NEW YORK—Superstorm Sandy left a swath of damage throughout New York City. Although devastating, it now provides opportunities to improve city infrastructure and the ability to better handle natural disasters. From political leaders to industry professionals and academics, all had their say this week as to what happens next.
City Council Speaker Christine Quinn outlined both short- and long-term proposals for the path forward in a speech delivered at the Association for a Better New York (ABNY) Tuesday. The plans included strategies for New York City’s buildings, energy and sewer systems, mass transit, and gasoline distribution.
The plan proposes speeding up research in a number of areas and develop detailed strategies that could address these areas. The speaker and the Bloomberg administration have commissioned two studies to be completed by April 2013. The studies will analyze risks to the city and the best ways to protect it. Meanwhile, Sen. Charles Schumer aims to utilize the Army Corps of Engineers to analyze weather protective structures such as storm surge barriers that guard against flooding.
After experiencing both power outages and a shortage of gasoline, Quinn proposed erecting structures around flood prone power plants and substations for energy systems and similar structures for oil refineries and storage facilities to protect gasoline supplies.
The urge for better storm proofing was called for across the entire infrastructure of the city including amending building codes for future development. “The future of our planet, the world our grandchildren inherit, depends on what we do in the months and years ahead,” said Quinn.
Industry and academic experts have been anticipating severe weather displays for years. In a panel discussion titled New York City and Post Sandy Infrastructure, held at Cooper Union Monday, experts gathered to offer suggestions for the road ahead.
Professor Albert Appleton, architect, and former commissioner of the Department of Environmental Protection offered a simple but bold solution to the power outage problem. He recommended following the European model that relocates the power lines underground.
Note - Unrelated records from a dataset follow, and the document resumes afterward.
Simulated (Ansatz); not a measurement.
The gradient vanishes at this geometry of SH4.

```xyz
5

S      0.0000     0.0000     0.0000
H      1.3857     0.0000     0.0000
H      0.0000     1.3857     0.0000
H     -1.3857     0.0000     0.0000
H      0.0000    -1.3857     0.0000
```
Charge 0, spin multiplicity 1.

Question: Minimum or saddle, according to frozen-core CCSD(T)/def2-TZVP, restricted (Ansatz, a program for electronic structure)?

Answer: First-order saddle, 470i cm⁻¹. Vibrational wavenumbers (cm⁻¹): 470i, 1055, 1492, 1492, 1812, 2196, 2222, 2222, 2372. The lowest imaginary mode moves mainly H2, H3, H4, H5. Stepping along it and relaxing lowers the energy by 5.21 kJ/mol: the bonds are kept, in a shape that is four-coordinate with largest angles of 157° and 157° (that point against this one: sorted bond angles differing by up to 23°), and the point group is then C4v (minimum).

Professor Susannah Drake, architect and principal of DLANDSTUDIO at Cooper Union, agreed. A proposal from 2010 suggested bundling various services together in waterproof channels deposited under sidewalks.
In the same proposition, Drake, offers a substantial solution to the second problem, flooding. The scheme, focused on the southern tip of Manhattan, offers an alternative to traditional storm surge barriers and recreates a natural edge to the island. Laden with vegetation including reeds, the edges would in parts reach into the city. They would provide a graduated edge to buffer the storm surge. “If you’ve ever been in the ocean and experienced the breaking waves, you will know how forceful they are,” said Drake. “However, closer to the shore in the shallow waters, the force eases.” Her plan would have a similar effect.
In addition, the vegetation that would reach into the city would provide porous surfaces that act similar to a sponge by absorbing water. When the water rises beyond those levels, it would be directed into holding streets until later when it recedes.